You are viewing a plain text version of this content. The canonical link for it is here.

Posted to common-user@hadoop.apache.org by Akira Kitada <ak...@gmail.com> on 2009/03/20 05:49:52 UTC

Splitting a big file into pieces with Hadoop Streaming?

Hi,

Can I split a input file into pieces based on the key? (Probably the
hash value of the key)
Considering Hadoop streaming is a kind of shell pipelines,
it seems to be impossible to do this, but I wanted to double-check
this to be sure.

Background: The output(an index file) is so large (more than 10G) that
it slows down my applications using that file without splitting it into pieces.

Thanks in advance.

Re: Splitting a big file into pieces with Hadoop Streaming?

Posted by Norbert Burger <no...@gmail.com>.

If you're trying to split the results of your MR job, seems like one
natural option is to simply add another MR job which post-processes
your data.  The mapper for this second job would just emit as many
unique keys as you want splits, and the value would be your original
data.  Reducer logic would just strip away the keys.

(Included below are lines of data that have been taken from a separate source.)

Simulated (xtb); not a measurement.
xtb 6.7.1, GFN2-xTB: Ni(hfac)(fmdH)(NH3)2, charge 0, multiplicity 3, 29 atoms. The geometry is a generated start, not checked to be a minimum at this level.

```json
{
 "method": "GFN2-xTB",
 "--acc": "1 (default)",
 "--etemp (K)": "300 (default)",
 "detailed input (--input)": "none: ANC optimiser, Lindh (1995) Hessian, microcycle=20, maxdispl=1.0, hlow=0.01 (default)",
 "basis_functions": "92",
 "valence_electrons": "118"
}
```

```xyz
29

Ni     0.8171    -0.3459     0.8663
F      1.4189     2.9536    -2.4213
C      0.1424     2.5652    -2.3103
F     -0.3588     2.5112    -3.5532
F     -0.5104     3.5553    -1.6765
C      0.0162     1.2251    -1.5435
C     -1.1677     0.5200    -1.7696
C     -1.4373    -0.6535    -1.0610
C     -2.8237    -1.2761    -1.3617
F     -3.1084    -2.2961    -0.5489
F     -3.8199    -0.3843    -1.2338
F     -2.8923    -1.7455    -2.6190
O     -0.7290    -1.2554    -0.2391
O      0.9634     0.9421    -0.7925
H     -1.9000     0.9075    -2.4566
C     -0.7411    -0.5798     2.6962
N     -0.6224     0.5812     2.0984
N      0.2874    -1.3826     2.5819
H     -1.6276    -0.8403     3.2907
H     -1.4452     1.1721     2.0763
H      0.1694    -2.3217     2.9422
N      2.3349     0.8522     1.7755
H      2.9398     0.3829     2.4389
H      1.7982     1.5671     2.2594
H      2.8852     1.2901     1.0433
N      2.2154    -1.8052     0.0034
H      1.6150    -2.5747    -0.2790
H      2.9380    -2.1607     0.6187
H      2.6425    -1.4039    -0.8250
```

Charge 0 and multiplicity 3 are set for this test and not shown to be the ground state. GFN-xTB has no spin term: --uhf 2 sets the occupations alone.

If this is too much work and your files are simple text files, you
could always fall back to head/tail (splits on record boundaries), or
split (splits on column boundaries), or a custom awk script.

Norbert

On Fri, Mar 20, 2009 at 10:10 AM, Nick Cen <ce...@gmail.com> wrote:
> i have a similar problem earlyer, and i just use the split and awk to split
> the file.
>
> 2009/3/20 Akira Kitada <ak...@gmail.com>
>
>> Hi,
>>
>> Can I split a input file into pieces based on the key? (Probably the
>> hash value of the key)
>> Considering Hadoop streaming is a kind of shell pipelines,
>> it seems to be impossible to do this, but I wanted to double-check
>> this to be sure.
>>
>> Background: The output(an index file) is so large (more than 10G) that
>> it slows down my applications using that file without splitting it into
>> pieces.
>>
>> Thanks in advance.
>>
>
>
>
> --
> http://daily.appspot.com/food/
>

Re: Splitting a big file into pieces with Hadoop Streaming?

Posted by Nick Cen <ce...@gmail.com>.

i have a similar problem earlyer, and i just use the split and awk to split
the file.

2009/3/20 Akira Kitada <ak...@gmail.com>

> Hi,
>
> Can I split a input file into pieces based on the key? (Probably the
> hash value of the key)
> Considering Hadoop streaming is a kind of shell pipelines,
> it seems to be impossible to do this, but I wanted to double-check
> this to be sure.
>
> Background: The output(an index file) is so large (more than 10G) that
> it slows down my applications using that file without splitting it into
> pieces.
>
> Thanks in advance.
>



-- 
http://daily.appspot.com/food/